I am a big fan of Google Docs and I store quite a number of documents there so that I can access them from where ever I have an internet connection. I don’t store anything too sensitive like my bank account details etc.
If Google disappeared over night I would miss all those documents and it would take too much time to download each doc one by one. Well now Google have added an export feature where you can export all the documents into one handy zip file. Go do that backup today! Here are the step-by-step instructions:
http://googlesystem.blogspot.com/2009/10/export-google-docs.html
This opens the whole discussion of storing your data in the “cloud”.
Do you fully trust the cloud services you use? Is your only copy of your data stored in the cloud? Would you miss all your email if your email provider disappeared overnight ?

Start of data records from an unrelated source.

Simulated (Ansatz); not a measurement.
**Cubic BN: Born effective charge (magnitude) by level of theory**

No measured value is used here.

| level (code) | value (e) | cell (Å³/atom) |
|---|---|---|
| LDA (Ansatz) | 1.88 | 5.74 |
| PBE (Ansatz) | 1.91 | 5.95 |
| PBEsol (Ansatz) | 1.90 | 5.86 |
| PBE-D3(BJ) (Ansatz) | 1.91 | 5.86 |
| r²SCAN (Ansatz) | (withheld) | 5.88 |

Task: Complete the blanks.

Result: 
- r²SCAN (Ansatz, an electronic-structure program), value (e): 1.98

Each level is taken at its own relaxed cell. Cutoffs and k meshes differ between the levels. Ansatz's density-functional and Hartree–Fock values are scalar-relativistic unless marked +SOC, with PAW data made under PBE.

Depends on your definition of storing data in “the cloud”. I am currently using a free service (up to 5GB) known as Dropbox and my data is available in the cloud as well as on my personal machine. Dropbox provides a utility to sync both locations so that a change I make on my personal computer is “immediately” available on the web. So I no longer have to worry about carrying that USB Junk Drive around. Otherwise, I too agree, nothing too sensitive, but needed documents nonetheless are now accessible to me as long as I have an Internet connection.
Thanks for stopping by Jason. I too now use Dropbox and find it excellent especially that it works on all the main OSes. So I can drop in a file on a Windows box and access it in Ubuntu – cool. I agree that there are multiple different forms of storing data in the cloud – some with local copies and some not. Keeping a local copy and a cloud backup such as Dropbox is probably the most ideal in that even if they disappeared overnight you would still have your files. Good point!